Little Girl Dreams: A dancer’s journey from an orphanage to center stage

JORDAN LEVIN | 8/3/2015, 12:05 p.m.
The extraordinary arc of Michaela DePrince’s life has taken her from African war orphan to international ballerina and cultural heroine.
Right photo: Dancer Michaela DePrince rehearses for her lead role in Le Corsaire in Johannesburg, July 10, 2012. DePrince, who was born in Sierra Leone, escaped the civil war and was adopted by a family in the U.S. This was her first professional full ballet role. Left photo: Keyonna Black, 13, left, and Monica Oliver, 12, Leonora Graham, 13, and Regina Delancy, 13, right, look on as Michaela DePrince, center, instructs ballet students at BE Dance Studios in Miami Gardens, Florida, on July 14. Denis Farrell/Carl Juste of Miami Herald

MIAMI GARDENS, Fla. (AP) – The extraordinary arc of Michaela DePrince’s life has taken her from African war orphan to international ballerina and cultural heroine.

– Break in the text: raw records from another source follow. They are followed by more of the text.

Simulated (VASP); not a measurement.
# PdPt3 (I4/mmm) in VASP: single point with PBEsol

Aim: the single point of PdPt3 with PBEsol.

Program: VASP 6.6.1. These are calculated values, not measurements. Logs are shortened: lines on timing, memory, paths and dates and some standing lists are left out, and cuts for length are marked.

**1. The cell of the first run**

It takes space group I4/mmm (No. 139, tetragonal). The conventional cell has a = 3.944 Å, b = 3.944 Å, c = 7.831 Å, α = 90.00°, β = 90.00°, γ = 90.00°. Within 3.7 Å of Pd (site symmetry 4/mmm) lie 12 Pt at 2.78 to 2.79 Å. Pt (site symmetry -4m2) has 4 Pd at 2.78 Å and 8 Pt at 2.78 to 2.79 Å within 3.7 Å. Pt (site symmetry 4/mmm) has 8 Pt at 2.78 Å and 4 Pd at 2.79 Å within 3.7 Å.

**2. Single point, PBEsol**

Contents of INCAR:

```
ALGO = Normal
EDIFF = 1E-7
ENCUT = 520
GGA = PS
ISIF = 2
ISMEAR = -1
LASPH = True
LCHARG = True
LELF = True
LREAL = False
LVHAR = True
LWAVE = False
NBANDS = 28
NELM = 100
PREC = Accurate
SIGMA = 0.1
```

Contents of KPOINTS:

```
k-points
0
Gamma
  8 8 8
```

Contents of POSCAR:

Perseverance and strength of spirit have been as important as luck and talent for DePrince, 20. Her dramatic story led to her being featured in the 2011 ballet documentary First Position and to appear on Dancing with the Stars. She has written an autobiography, Taking Flight: From War Orphan to Star Ballerina and a TED talk about her experience. In Europe, where she dances with the Dutch National Ballet, she is a celebrity.

She is also committed to using her fame to help young African American dancers like those at BE Dance Studios in Miami Gardens, where she recently spent a week teaching and speaking. She hopes to inspire them to overcome obstacles, whether it be insecurity about their bodies or talent, difficult circumstances or the prejudice that enshrines pale, pristine ballerinas.

“I’ve always wanted to be a role model, especially to young Black girls,” said DePrince, who has taught at schools in Brooklyn and South Africa. “I think I can inspire them to just push and believe in yourself and become whatever you want. I’ve been through so much, but I was able to go forward to what I’ve always believed in.”

She is a heroine in the dance world.

Studio owner Perpetua “Peppie” Phillips took her students to see First Position, which focuses on DePrince and other competitors at an elite ballet competition. Photos of her and Misty Copeland, another famous African American ballerina, decorate the studio. Recently, several dozen girls, from 3-year-olds in sparkly pink dresses to earnest teenagers, crowded the studio for a book signing and talk.

“I didn’t believe she was actually coming,” said Regina Delancy, 13, who recently took a class with DePrince. “It’s an honor and a great experience for someone as great as her to be here and to teach us what she knows. If she can make it that far she can show other people they can do the same.”

DePrince’s story is as horrific and miraculous as that of any enchanted swan queen or princess. Born in a small village in Sierra Leone in West Africa, she was 3 years old when her father was killed by rebel soldiers in a massacre at the mine where he worked. The uncle who grudgingly took in DePrince and her mother gave them so little to eat that the mother, who often gave her food to her daughter, died of starvation. The uncle took DePrince to an orphanage, where the female caretakers abused her and called her a devil’s child because of white blotches on her skin, caused by a skin condition called vitiligo. She watched a gang of rebel soldiers kill the teacher who was the only woman who was kind to her, slashing open her pregnant belly and threatening to kill DePrince when she protested.

Hope literally flew into her life when the wind blew an old copy of Dance Magazine against the bars of the orphanage gate. On the cover was a photograph of a ballerina in a pink tutu. And DePrince, who had never seen a White person, much less a ballet dancer, latched onto the image.